We recently filed comments with the Organization for Economic Cooperation and Development’s (OECD) Council on Public Integrity, making suggestions on the Council’s draft Recommendation on Public Integrity.

The OECD is a forum where the governments of 34 democracies with market economies work to promote economic growth, prosperity, and sustainable development.

The OECD Recommendation deals with promoting integrity in government, with an emphasis on the use of management techniques.

As background, we’re both actively involved with the Rutgers Center for Government Compliance and Ethics. (Joe is the chair and Emil is the executive director.) We are not writing this on behalf of Rutgers; we are writing as individuals.

Based on our decades of practical compliance and ethics experience, we suggested to the OECD that:

1. The Council on Public Integrity should use the concept of a compliance and ethics (“C&E”) program, as widely applied globally, as a starting point and model. C&E programs are already widespread — why reinvent the concepts?

2. The Council should consider using the OECD Working Group on Bribery’s Good Practice Guidance modified to address public integrity and public sector entities. These are good standards for compliance programs — why not use them?

3. The Recommendation should include a examples to illustrate how the suggestions in the Recommendation would work on a best practice basis.

4. The Council should include public international organizations, such as the OECD, in the scope of the Recommendation. We think it is good for those making recommendations to follow their own advice. 

5. The Recommendation should call on the public sector to promote C&E in the private sector to protect public integrity. If we want honest government it helps to promote integrity in the private sector, and C&E programs there help protect everyone.

6. The Council should advise states not to take actions that undercut C&E programs anywhere, whether in the private sector or the public sector. There have been some terribly ill-advised actions by governments that hurt C&E programs. Why have one part of government undermining something that another part is promoting?

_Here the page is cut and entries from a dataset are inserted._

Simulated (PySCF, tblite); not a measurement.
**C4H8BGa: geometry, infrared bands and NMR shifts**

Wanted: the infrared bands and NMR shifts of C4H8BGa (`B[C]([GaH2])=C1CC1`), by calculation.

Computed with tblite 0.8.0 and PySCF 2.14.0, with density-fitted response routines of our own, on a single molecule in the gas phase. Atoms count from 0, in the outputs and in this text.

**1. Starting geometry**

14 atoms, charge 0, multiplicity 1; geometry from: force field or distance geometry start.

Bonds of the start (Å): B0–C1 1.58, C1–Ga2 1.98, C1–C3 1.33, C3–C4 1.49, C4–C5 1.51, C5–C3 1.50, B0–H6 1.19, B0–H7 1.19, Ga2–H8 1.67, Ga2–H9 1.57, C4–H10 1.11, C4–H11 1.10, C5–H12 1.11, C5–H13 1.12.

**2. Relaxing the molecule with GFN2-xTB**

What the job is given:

7. The Council should form an ongoing working group to promote and implement the Recommendation. The Recommendation is good, and should have some ongoing life.

8. The Rutgers Center for Government Compliance and Ethics offers an important resource for development of public integrity programs. It’s a one-of-a-kind source for guidance on how government agencies can implement their own, internal C&E programs.  

*     *     *

We posted the actual filing here.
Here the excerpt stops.